By Ann Carey
For more photos visit the photo gallery
SOUTH BEND — Three diocesan seminarians — Craig Borchard and David Violi of St. Pius X Parish in Granger, and Robert Garrow of St. Matthew Cathedral — were ordained to the diaconate Saturday, May 23, at St. Matthew Cathedral in South Bend.
It was the first time in many years that an ordination has taken place in South Bend, as ordinations normally are celebrated in the Cathedral of the Immaculate Conception in Fort Wayne. However, since the three men being ordained are from the South Bend area, Bishop Kevin C. Rhoades granted their request to have the ordination at St. Matthew, and their friends and families nearly filled the pews for the colorful ceremony.
Area Knights of Columbus formed an honor guard along the center aisle as the celebrant, Bishop Rhoades, concelebrating diocesan and visiting priests, diocesan deacons and seminarians, and other dignitaries processed into the cathedral. Also attending were members of several religious orders.
Bishop Rhoades opened the celebration by welcoming the parents, families and friends of the candidates before beginning the Rite of Ordination, which is rich with meaning and symbolism. The glory of the ceremony was enhanced by the voices and music of the Diocesan Choir and Cantus Cathedralis.

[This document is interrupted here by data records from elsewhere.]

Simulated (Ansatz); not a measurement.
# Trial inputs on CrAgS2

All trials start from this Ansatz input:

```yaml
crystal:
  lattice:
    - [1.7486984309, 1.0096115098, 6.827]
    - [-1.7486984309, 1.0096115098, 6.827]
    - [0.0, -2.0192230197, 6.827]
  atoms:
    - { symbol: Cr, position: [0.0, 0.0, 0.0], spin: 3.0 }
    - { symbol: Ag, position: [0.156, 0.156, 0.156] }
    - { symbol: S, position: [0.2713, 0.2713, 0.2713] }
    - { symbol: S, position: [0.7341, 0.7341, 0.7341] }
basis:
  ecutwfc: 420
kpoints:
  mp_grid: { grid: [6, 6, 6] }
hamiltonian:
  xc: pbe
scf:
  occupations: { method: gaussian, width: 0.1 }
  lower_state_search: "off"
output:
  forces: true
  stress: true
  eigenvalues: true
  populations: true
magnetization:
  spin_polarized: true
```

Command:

After the chanting of the Gospel came the Election of the Candidates, whereby each candidate is formally chosen for ordination and becomes referred to as the “elect.” Father Andrew Budzinski, parochial vicar at St. Vincent de Paul Parish, Fort Wayne, and diocesan vocation director, presented each candidate to Bishop Rhoades. Father Budzinski testified to the worthiness of each, after which Bishop Rhoades formally accepted the men to be ordained as deacon.
In his homily Bishop Rhoades noted that May 23 was the vigil of Pentecost: “Today we rejoice that the same Holy Spirit, who descended on the apostles on Pentecost, will descend upon three disciples of Jesus to strengthen them to serve the evangelizing mission of the church as deacons.”
Bishop Rhoades noted that the role of deacon is to assist the bishop and priests in divine worship, prepare the Eucharistic Sacrifice and distribute the Lord’s Body and Blood to the faithful. Alluding to the second reading from the Acts of the Apostles (8:26-40) that described the evangelizing work of Phillip, one of the original seven deacons of the Church, the bishop said that the new deacons will proclaim Jesus to people, explain Scriptures and baptize, just as Phillip did.
The bishop reminded the three men that to fulfill this mission, they must immerse themselves in God’s Word “to meet the living God and to be continually transformed by our encounter with Him in prayer.” He also stressed the “tremendous responsibility” of proclaiming the Gospel and preparing meaningful homilies that “prepare the faithful well for the Eucharist … help them grow in faith, hope, and charity and experience the joy and peace that the Gospel of Jesus brings to our lives.”
The Gospel for the ordination Mass was Luke’s (10:1-9) account of Jesus sending the 72 disciples forth to evangelize, and Bishop Rhoades compared that account to the present day.
“As it was 2,000 years ago, so it is today: The harvest is abundant, but laborers are few. I thank the Lord that He has heard the prayers of so many people of our diocese for more laborers for His harvest.”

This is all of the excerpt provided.